When they fall in love and seek to escape or communicate with their beloveds, the ladies perform an active role to make the venture possible. Both in Milun and Eliduc, the ladies initiate the courtship. In the case of Milun, the lady is further active in sending messages via the swan and even managing to escape. The lady in Guigemar plays an active role in ensuring her beloved’s loyalty. Before he can strap a chastity belt on her, she ties a knot in his arm which only she can untie. In these instances, the narrator shows that women are not merely objects of adoration but instrumental in the narratives of love and desire. She thus disrupts the stereotype that links masculinity with activity and femininity with passivity.

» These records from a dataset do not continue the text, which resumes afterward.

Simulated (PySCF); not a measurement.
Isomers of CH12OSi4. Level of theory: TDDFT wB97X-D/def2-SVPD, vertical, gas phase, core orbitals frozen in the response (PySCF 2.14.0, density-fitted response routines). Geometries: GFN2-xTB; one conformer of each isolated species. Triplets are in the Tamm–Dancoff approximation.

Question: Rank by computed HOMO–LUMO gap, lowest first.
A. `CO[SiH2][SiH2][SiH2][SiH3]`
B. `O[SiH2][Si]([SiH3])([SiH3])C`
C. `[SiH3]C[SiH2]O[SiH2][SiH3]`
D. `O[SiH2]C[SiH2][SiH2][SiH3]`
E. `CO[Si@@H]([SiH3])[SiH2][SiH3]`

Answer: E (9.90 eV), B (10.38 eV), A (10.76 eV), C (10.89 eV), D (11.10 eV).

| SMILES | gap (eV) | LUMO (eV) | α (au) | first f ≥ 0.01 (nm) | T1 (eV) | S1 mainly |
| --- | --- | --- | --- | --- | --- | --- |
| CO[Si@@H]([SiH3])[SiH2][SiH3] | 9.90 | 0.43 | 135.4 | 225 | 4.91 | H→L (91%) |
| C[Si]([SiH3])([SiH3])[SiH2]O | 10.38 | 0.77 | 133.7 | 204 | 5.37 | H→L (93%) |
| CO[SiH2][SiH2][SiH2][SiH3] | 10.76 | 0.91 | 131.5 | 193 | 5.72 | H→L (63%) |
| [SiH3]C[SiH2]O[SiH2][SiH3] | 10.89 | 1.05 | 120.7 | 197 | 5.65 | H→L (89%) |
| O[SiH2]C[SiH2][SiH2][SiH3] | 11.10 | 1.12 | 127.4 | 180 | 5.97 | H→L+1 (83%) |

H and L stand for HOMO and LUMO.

While the lady has a tendency to act alone, there are examples of female cooperation where women act together in favor of the common good, rather than out of a wish for selfish gain. The Lais’ female powerhouse, Lanval’s fairy, is accompanied by two beautiful damsels. By virtue of their poise and confidence, the ladies who precede the fairy’s grand entrance, both to Lanval, and later before the public at his trial, fulfill the narrative function of building suspense. They also show that the fairy has a matriarchal household that rivals and poses an alternative to the king’s patriarchal one. The “very beautiful island” in Avalon that she and her servants inhabit, and where she takes Lanval, is a utopian realm that is almost too mysterious for the narrator to conceptualize (81).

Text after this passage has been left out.